MapReduce Goes Commercial, Integrated With SQL
CurtMonash writes "MapReduce sits at the heart of Google's data processing — and Yahoo's, Facebook's and LinkedIn's as well. But it's been highly controversial, due to an apparent conflict with standard data warehousing common sense. Now two data warehouse DBMS vendors, Greenplum and Aster Data, have announced the integration of MapReduce into their SQL database managers. I think MapReduce could give a major boost to high-end analytics, specifically to applications in three areas: 1) Text tokenization, indexing, and search; 2) Creation of other kinds of data structures (e.g., graphs); and 3) Data mining and machine learning. (Data transformation may belong on that list as well.) All these areas could yield better results if there were better performance, and MapReduce offers the possibility of major processing speed-ups."

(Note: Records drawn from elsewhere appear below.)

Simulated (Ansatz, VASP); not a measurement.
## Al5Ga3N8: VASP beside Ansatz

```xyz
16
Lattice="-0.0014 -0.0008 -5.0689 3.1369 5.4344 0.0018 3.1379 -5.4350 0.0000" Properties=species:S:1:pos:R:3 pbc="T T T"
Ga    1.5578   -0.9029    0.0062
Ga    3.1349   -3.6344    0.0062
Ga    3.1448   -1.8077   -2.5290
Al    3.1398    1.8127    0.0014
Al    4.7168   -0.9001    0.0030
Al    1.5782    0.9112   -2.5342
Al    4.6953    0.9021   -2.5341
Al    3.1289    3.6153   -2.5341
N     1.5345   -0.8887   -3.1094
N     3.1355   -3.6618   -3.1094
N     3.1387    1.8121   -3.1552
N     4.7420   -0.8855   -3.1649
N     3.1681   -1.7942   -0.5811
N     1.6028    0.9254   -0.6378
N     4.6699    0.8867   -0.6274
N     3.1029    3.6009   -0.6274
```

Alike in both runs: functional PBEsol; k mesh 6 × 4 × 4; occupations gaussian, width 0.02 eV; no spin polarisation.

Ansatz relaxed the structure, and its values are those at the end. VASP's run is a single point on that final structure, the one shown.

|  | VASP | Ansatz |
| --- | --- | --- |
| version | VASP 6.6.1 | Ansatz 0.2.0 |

and can I run Linux on it? Or it on Linux? Is it available for my iPhone?
Not like MySQL cared about data integrity in the past. . . whay start now?!
Gaaah! Data corruption!
Your post must have been stored in MySQL...
The correct project name is Hadoop. It was factored out of Nutch 2.5 years ago. And Yahoo has been putting a lot of effort to make it scale up. We run 15,000 nodes with Hadoop in clusters of up to 2,000 nodes each and soon that will be 3,000 nodes. I used 900 nodes to win Jim Gray's terabyte sort benchmark by sorting 1 TB of data (100 billion 100 byte records) in 3.5 minutes. It is also used to generate Yahoo's Web Map, which has 1 trillion edges in it.
http://research.google.com/archive/sawzall.html
Sawzall is essentially designed around the mapreduce framework. It's impossible to *not* write a mapreduction in Sawzall. The way it works:
Your program is written to process a single record. The magic part happens when you output: you have to output to special tables. Each of these table types has a different way that it combines data emitted to it.
So, during the map phase, your program is run in parallel on each input record. During the reduce phase, the reduction happens according to the way the output tables do whatever operation was specified.
There was some work to be done having enough different output tables to do everything that was useful, especially since you might want to take the output and plug it in as the input to another phase of mapreduction.
One of the biggest reasons this was a major innovation for Google was that it let some of the people who weren't really programmers still come up with useful programs, because the Sawzall language was pretty simple (especially when combined with some of the library functions that had been implemented to do common sorts of computations.) There were also some interesting ways in which the security model was implemented, but as far as I know they haven't been published yet.
There certainly are plenty of other technical things that can be done to improve a system like MapReduce (and I know that many of them were in various forms of experimentation when I left the company) but at least some of them are highly dependent on Google's infrastructure, and not really relevant to a general discussion. (I suspect that the papers linked above might have some hints, but it has been a while since I looked at them.)